Nation/World

Idaho preschooler saved from jaws of mountain lion in rare attack

The first time the mountain lion pawed its way through the Idaho campsite Friday, the cat went unnoticed by everyone except for one woman. Kera Butt was camping with her family in Green Canyon Hot Springs, near Yellowstone National Park, when she caught a glimpse of the animal.

"As we were eating dinner, I turned my head and saw the back part of the cat," Butt told East Idaho News. "I saw it move and I told everyone, 'I just saw a cat.'"

Her family was skeptical. It must have been a different species of animal – perhaps she had mistaken a wolf for the larger predator, they said. Though mountain lions are native to the Yellowstone area, the cats are almost mythical in their ability to go unseen. They are stealthy hunters and usually shy around humans. Moreover, no more than a few dozen live in the 3,000-square-mile park at a time.

Butt's eyes did not deceive her. She had indeed spotted a mountain lion, an event the Idaho Department of Fish and Game called "highly unusual." Stranger still, the big cat would return later that night — in a brief moment that, to the Butt family, unfolded in horror.

By around 9 p.m. Friday night the family had dispersed throughout the campground after dinner. A few cousins went down to the creek to play. Butt had taken one of her daughters to use the bathroom in the forest, said Jim Sevy, a relative, in an interview with East Idaho News. Just beforehand, she put her daughter Kelsi, 4, in the tent to take a nap.

But Kelsi emerged soon after to join her cousins in the stream. "She got out of the tent because she couldn't find her shoe," Sevy, Kelsi's grandfather, said.

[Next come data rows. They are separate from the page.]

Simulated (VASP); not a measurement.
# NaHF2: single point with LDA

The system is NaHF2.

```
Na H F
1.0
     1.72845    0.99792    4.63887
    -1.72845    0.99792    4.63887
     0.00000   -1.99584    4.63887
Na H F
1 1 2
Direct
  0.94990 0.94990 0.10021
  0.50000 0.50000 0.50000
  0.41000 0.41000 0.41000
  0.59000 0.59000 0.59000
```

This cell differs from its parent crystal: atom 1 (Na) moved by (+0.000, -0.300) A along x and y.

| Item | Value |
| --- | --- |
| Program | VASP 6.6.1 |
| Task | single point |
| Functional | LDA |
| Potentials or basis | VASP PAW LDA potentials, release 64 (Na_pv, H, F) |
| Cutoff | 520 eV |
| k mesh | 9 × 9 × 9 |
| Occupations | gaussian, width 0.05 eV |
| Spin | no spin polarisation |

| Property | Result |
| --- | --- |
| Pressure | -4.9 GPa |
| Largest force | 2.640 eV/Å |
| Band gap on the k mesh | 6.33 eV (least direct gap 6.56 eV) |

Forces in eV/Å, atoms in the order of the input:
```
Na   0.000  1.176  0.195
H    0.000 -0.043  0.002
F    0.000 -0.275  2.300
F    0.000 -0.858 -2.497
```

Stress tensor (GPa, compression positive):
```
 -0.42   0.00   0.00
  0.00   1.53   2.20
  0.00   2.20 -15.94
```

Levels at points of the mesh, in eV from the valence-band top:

In that moment, the mountain lion struck. The adults in the family heard screaming – one of the 10-year-old cousins had witnessed the ambush. And as they ran toward the sounds, they saw the cat holding Kelsi in its mouth.

ADVERTISEMENT

"The cat bit Kelsi on the side and tried to pick her up and drag her a little bit," Butt told East Idaho News. When the animal could no longer keep the child in its teeth, it attempted to grip her in its paws.

The Butts rallied to Kelsi's defense. They hollered at the animal until it gave up and fled as swiftly as it had come.

"The family began yelling at the cougar," said Gregg Losinski, a conservationist with the Idaho Fish and Game Department, to the Rexburg Standard Journal, "and it dropped the girl and fled."

Mountain lion attacks on humans are rare. In one study of reported attacks in the U.S. between 1950 and 2009, researchers found 141 victims and 15 deaths, with reported attacks peaking in 1990. When mountain lions prey upon children, about one in four attacks are fatal, a group of Canadian scientists concluded in a 1998 survey of 50 attacks. Should a big cat attack, anecdotal evidence suggests fending it off with a rock or stick can be successful – though experts warn that bending over to pick up a weapon, or to lift a child, can expose vulnerable necks.

In Kelsi's case, the sound was enough fury. The animal disappeared after letting the child go relatively unharmed, considering the circumstances. "She is doing fine," Sevy told East Idaho News. "Her great-grandpa gave her a priesthood blessing and told her she will have stories to tell."

The girl was treated for scratch marks and puncture wounds on her arm, thigh and back, and was given a shot for rabies. Quick thinking and vigilance, the Fish and Game Department said in a press release, averted a tragedy. Butt was not immediately able to respond to a message from The Washington Post for comment.

As for the mountain lion, a young female cat was found nearby the camp early Saturday. Authorities recruited Mike Pimentel, a local hunter, to track the cat; his hounds treed a mountain lion around 2 a.m., according to the Fish and Game department. The lion was killed by Madison County Sheriff's Office deputies.

Through it all, Butt said she knew Kelsi was going to make it through the attack, as she told East Idaho News. "I just had this comfort that she was okay and I felt like angels were there protecting her," Butt said. And to show a mountain lion attack can't keep a preschooler down, Kelsi was firm in that she wanted go to church on Sunday to display her injuries to her friends.